Harry Potter & The Deathly Hallows Part 1


Harry Potter is heading off. The first in a double bill of farewells, The Deathly Hallows Part 1, is a passable thumb-twiddler for impatient fans but the beginning of the end for this dwindling saga fails to generate the tension required to maintain interest in the conclusion to follow (in swanky but unrequested 3-D) next July.

As the last installment The Half Blood Prince hinted, the world of Harry Potter has become a scarier, more threatening place. This story opens with a series of poignant sacrifices as Harry (Daniel Radcliffe), Ron (Rupert Grint) and Hermione (Emma Watson) leave the comfort of their families and the alma mater of Hogwarts behind and strike out on their own. Harry’s mortal enemy, the now all-powerful wizard Voldemort (Ralph Fiennes) has taken control of the Ministry of Magic and declared the teenager to be “Undesirable No. 1”. The Orwellian Ministry, now overseen by psychotic housewife Dolores Umbridge (Imelda Staunton), has started a campaign against mudbloods, wizards born to Muggles, the echoes of Nazism underlined by black-shirted soldiers carrying scarlet banners.

Harry’s only hope of stopping Voldemort lies in his finding and destroying the mystical horcruxes, fragments of the Dark Lord's septic soul hidden throughout the magical world. The late, lamented Dumbledore has left behind a series of clues but the central trio must venture out on their own to locate the hidden objects by decoding symbols and tracking down lost witches and wizards, all without the support of their usual champions. Then, suddenly, the trio is split. Paranoid, jealous Ron leaves Harry and Hermione to continue the quest on their own, with director David Yates employing the divide to spin the series’ most unstructured, free-form chapter yet, a lumbering, bleak winter spent camping out, going from shadowy forest to windblown cliffs, as the trio join the dots on their quest while engaging in a timid teenage bicker.
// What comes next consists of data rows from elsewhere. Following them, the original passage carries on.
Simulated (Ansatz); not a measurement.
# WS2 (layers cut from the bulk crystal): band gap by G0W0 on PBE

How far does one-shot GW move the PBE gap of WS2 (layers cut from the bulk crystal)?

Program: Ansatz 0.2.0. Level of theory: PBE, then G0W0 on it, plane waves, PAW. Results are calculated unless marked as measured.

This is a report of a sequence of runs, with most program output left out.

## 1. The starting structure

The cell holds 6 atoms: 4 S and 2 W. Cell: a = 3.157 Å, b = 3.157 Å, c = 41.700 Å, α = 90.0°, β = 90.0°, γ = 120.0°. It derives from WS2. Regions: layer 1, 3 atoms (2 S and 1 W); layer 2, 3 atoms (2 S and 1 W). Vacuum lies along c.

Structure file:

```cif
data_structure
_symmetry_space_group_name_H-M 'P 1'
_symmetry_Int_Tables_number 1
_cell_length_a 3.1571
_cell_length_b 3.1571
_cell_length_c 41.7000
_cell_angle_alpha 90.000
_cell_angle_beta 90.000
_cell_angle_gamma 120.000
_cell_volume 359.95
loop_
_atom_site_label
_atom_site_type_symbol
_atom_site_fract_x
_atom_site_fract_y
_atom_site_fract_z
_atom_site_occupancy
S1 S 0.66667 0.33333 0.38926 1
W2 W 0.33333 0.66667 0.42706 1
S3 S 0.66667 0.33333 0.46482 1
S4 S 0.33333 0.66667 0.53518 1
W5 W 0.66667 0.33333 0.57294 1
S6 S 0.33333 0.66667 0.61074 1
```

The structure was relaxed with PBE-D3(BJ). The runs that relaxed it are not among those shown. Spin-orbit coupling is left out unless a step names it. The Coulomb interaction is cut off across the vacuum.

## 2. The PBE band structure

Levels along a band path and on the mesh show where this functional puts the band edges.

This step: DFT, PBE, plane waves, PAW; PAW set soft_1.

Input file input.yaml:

Even with returning screenwriter Steve Kloves cleaving Rowling’s 700 page novel in two more or less equal halves, Yates’ film stumbles under the weight of its awkward exposition. The tone is richly gloomy but the choppy story never achieves the same uniform tenor, unfolding as a procession of crisis moments played as interchangeable action sequences; flashily photographed and edited and awash with impressive CGI effects but essentially inert and uninvolving. Far better are the film’s few quiet moments; the central trio’s bleak trek through the wintry British landscape, a beautiful shadow puppet-inspired animation that explains the origins of the title and a late scene in a snowbound cemetery that is one of the few occasions of emotional honesty in the entire franchise.

It’s not only the story that has matured; these characters have grown up in front of us. Harry’s serious face now sports tufts of wispy stubble, tomboy brain-box Hermione has matured into a sensible romantic heroine while Ron has gone from squeaky-voiced scaredy-cat to square-shouldered hunk. No longer able to hide behind the tag ‘child-actors’, these young veterans, who have been playing the roles for almost a decade, must carry the vast weight of this film entirely on their own. Radcliffe and Grint emerge as the victors, with Watson looking uncomfortable, even when sitting still. What is sorely lacking is something conclusive for any of them to do, with Part 1 only a drawn-out set-up for the last hurrah to come next year. And not a moment too soon.